Freedom is a difficult to explain concept to most people …. Most equate freedom with anarchy , but given the choice between oppression and anarchy most rational human beings would chose oppression ….
Freedom, just because you've dabbled in Rousseau, philosophy, or political aesthetics doesn't mean you understood the book. It's actually embarassing.
Consider freedom to be that frame work within our own company and everything that goes along with it … Consider anarchy to be liquidation ….
Speaking from the pax side of the equation. Your company is one of many actors in the business of aviation. How each company elects to go about their business is up to them, but the bottom line always remains the bottom line. Devise a product, target a market, execute a coherent plan, do so credibly and consistently, and you have a company which might actually survive the fray of competition.

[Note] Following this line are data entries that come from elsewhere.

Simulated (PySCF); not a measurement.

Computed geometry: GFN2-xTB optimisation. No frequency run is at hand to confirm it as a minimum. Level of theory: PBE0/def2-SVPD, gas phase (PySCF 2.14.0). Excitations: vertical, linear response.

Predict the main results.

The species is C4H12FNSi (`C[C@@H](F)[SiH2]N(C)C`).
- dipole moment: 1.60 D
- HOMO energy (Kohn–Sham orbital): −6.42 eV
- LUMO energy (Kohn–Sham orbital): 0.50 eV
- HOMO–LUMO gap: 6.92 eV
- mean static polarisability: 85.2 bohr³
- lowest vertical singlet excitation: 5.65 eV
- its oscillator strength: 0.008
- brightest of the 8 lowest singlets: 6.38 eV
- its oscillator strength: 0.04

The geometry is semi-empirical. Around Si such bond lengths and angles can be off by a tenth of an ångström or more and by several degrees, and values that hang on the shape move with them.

Now Tempe came into this acquistion as cocky, self-assured riverboat gamblers who thought they knew all there is to know . . . call it freedom of thinking if you wish. In any case, they had dreams of grandeur via mergers instead of running the damned airline they claimed to be integrating. OK . . . Tempe gave the pilots their "freedom" by failing to signal their position on combining east/west pilots . . . . we all know how that one has turned out. We pax also pay big time for all of the screw ups that this management team pours over our heads ( so too do the employees ). I guess I'll call this freedom to get screwed.
So your airline is presently in a fight for survival. Welcome to the real world dude. But guess what? That world ain't standing still for any of us. The game has changed for airlines and suddenly, it really does matter if you have a competent, capable, and trustworthy management to lead it through the simultaneous oil/recession gauntlet from which every airline is probably not gonna emerge. Survival of the fittest . . . sounds more like Darwin than Rousseau to me.
As a pax, I gotta put my faith in the cockpit crew ( that MAD crew of mine did a fantastic job a couple of weeks ago adjusting to reality ). Those folks know what they're doing despite the present acrimony in the family. And if your pilots have told the company that they disagree with fueling procedure, and those folks up top are blowing them off, then I wanna know about it. I know that planes are not gonna be dropping out of the sky on empty, but I respect those folks who have my safety in mind. One can always argue that a different approach is better.
But your company is what it is. You talk of anarchy and liquidation. Have you been reading Emma Goldman's biography again? What's wrong with US is more fundamental than what you cryptically suggest. Your management lied to pax and they executed badly. Your pax, especially elites, marched out the door . . . using their freedom of choice I guess. If you want them back then you need both product and the integrity to win back their trust. It just so happens that you must do this at a dire phase in the history of commercial aviation.
It's unfortunate that management presently elects a prickly pear cactus response. My hats off to those pilots who are willing to disagree with a management which is desperate to rubber stamp itself through this potentially fatal business crisis instead of acknowledging the wisdom that many tiers of their employees have acquired over the years. But I'm glad to know what's going on with the airline that we're presently investing our travel $$ in.
Sorry for intruding into an internal debate, . . . I suspect I must be allergic to freedom, although anarchy also makes my butt itch.
Looking forward to our return flight from MAD in a couple of days.